Understanding configuration complexity

Photo by Ryutaro Tsukata from Pexels

Have you struggled with increasing complexity of managing and maintaining software configuration? Some time ago, I saw a reference to what was called the Configuration Complexity Clock. It describes phases in how the complexity of software configuration grows. This name originally came from a blog post by Mike Hadlow in 2012.

This is something we should know and think about before we end up in a bad, unmaintainable place.

Mike Hadlow’s description resonated with me, and I have seen this pattern multiple times.

I work a with infrastructure-as-code, so I will mention some of these tools. However, the considerations expressed with the configuration complexity clock apply to any software, really.

In the infrastructure-as-code space, there are several tools available, for example

  • AWS CloudFormation
  • Terraform
  • Azure Resource manager
  • Bicep
  • AWS Cloud Development Kit
  • Terraform Cloud Development Kit
  • Pulumi

The latter three all use regular programming languages to describe cloud infrastructure.

They can be great for building abstractions to more maintainable infrastructure components. However, they also add complexity to the picture, because you get the full freedom of a regular programming language. Instead of hammer you get a nail gun - you can work some much quicker, but you can also hurt yourself more, if you are not careful.

So what is this idea of the configuration complexity clock?

The configuration complexity clock

The simple starting point is at 12 o’clock, with a simple software-based solution where everything is hard-coded. Usually though in the design and work before it gets production ready, the need to make it configurable with come into play. This may be simple configuration values in a file, environment variables or command-line options. You just provide a value for a setting, and that is it. This may be at a time of deployment, or start time.

As the software develops, there may be a need to have some configuration shared between different components, and some may need to be updated in run-time instead. Configuration values may be stored in various types of shared data stores or databases. We are at 3 o’clock and go beyond that.

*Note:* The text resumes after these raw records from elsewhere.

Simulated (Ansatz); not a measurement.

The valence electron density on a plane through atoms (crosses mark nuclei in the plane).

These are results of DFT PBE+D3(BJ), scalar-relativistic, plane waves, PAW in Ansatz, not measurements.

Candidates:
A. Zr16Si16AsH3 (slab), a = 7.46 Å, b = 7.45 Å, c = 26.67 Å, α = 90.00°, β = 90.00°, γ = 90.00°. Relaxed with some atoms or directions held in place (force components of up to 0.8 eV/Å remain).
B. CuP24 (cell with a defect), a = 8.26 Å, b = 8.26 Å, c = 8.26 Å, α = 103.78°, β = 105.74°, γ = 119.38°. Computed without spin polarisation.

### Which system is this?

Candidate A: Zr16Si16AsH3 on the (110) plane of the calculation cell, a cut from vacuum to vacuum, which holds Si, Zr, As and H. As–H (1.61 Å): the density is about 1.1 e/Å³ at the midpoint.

Eventually, providing different values may not be good enough. The business needs cannot be provided by just simple values, be it at deploy-time or run-time. It takes too long to let developers code the more complex business logic into software solution, so we may look at using rules engine to allow these things to be managed by people not deep into the software solution itself. So we establish rules engine, initially with some simple rule logic (e.g. if-then-else statements). We are at 6 o’clock.

The requirements get perhaps even more complex, and the rules engine is no longer enough. We need the power of an actual programming language! Here, it could end up into building a full-fledged domain-specific language (DSL). There is tremendous flexibility here, you can do almost anything with it!

Over time, though, these solutions became harder to understand. In particular, if there is a proprietary DSL, it will be hard to have people skilled in using and maintaining this solution.

In the end, it becomes just as complex to maintain as if it was hard-coded directly, and we have come full circle.

Where do our infrastructure-as-code solutions fit into this?

I would put solutions such as AWS CloudFormation, Terraform, somewhere around 5 o’clock to 7 o’clock perhaps. They are a mix of configuration values and rules engine.

AWS CDK, Terraform CDK and Pulumi, I think they are in the 9o’clock to 12o’clock are in terms of expressiveness and potential complexity, but without some disadvantages that a custom DSL would bring.

In my experience, I have spent a fair amount of time building abstractions with tools like AWS CDK, to expose infrastructure at 3 o’clock complexity roughly to others. That can work great for those that use these abstractions, but it also means that I may become a bottleneck myself, if there are not enough people to build and maintain those abstractions. And these abstractions are often custom abstractions. Sometimes, it works out great, but in other cases, not as much.

AWS CDK is a very nice tool, but it does not provide alternate or simpler ways to express any abstractions you build. You still have to work with the programming language code, or build other interfaces on top of it.

It depends on your organisation whether that is a good fit for you. I see a lot of productivity gains with adopting something like AWS CDK, but also that too much of it may end up hurting productivity as well.

I wish I would have some solid advice here on what to use when, but I am looking for more options myself to consider. I think that configuration languages like CUE are interesting to explore further and see how that fits, or tools like Crossplane which has some interesting ideas as well.

What do you think? What is your approach to managing configuration complexity?